Traveling west to the suburbs of Doha, McManus eventually found the crown jewel of Qatar’s World Cup campaign: Aspire Academy, a sprawling, air-conditioned complex that houses football pitches, gyms, basketball courts, and an Olympic-sized swimming pool. It also has a school and dormitories. Here, Qatar developed the players who helped the national team win the Asia Cup in 2019, carrying it to as high as 42nd in the world from 113th.

Imagine Leicester City winning the Premier League with homegrown players, one coach who worked at Aspire for 13 years told McManus. The academy had indeed done something incredible, not only ending Qatar’s reliance on hired guns and foreign-born players but cultivating talent from a pool of only a few thousand athletes. Qatar monitored even the worst of the bunch, and those who struggled left with at least an education.

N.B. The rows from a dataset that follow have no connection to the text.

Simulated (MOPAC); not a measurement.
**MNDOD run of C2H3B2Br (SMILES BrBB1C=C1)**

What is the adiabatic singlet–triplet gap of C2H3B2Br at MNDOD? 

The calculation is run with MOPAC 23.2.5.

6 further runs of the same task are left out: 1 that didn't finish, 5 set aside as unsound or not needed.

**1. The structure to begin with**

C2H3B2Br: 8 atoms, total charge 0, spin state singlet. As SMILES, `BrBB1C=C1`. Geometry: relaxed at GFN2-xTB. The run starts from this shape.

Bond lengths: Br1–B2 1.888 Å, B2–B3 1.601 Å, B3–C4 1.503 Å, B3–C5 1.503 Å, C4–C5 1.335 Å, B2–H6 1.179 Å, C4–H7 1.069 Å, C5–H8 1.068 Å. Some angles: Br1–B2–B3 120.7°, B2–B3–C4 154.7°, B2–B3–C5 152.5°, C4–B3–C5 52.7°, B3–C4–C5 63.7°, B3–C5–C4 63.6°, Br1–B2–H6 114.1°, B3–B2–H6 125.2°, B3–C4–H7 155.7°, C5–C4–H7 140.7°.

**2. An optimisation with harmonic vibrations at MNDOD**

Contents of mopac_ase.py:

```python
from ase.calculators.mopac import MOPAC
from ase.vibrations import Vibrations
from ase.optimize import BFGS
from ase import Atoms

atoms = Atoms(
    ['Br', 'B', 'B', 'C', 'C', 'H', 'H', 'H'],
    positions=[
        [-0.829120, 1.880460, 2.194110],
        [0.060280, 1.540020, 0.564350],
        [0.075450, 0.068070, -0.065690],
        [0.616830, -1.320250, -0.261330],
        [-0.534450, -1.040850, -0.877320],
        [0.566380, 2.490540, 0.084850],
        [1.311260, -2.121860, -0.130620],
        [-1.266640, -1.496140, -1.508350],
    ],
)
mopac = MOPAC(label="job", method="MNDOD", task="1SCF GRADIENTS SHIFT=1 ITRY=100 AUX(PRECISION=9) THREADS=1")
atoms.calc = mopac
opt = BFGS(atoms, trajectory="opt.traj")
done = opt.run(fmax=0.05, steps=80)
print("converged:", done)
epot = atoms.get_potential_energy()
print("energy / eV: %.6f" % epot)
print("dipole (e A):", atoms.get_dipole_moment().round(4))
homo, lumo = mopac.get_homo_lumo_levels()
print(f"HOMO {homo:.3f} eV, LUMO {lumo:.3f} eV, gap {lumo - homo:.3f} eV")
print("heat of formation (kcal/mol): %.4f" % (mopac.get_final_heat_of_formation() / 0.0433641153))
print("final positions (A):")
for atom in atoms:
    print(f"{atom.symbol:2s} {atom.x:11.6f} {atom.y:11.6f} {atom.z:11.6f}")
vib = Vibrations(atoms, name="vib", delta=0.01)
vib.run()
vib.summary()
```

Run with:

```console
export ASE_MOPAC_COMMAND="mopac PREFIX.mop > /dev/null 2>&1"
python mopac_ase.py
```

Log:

But Aspire is a clear outlier in Qatari society, an institution that favors long-term planning and patience in a country built on inequality, instant gratification, and token gestures.

“Like many people from Europe, the Qatar that was available to me was a pretty enjoyable place with lots of amenities, freedom of movement, and lots of fun to be had,” McManus said. “As I branched out and tried to understand the Qatars of other people, I experienced through them just how those other worlds in the country are, for lack of a better term, not so good.”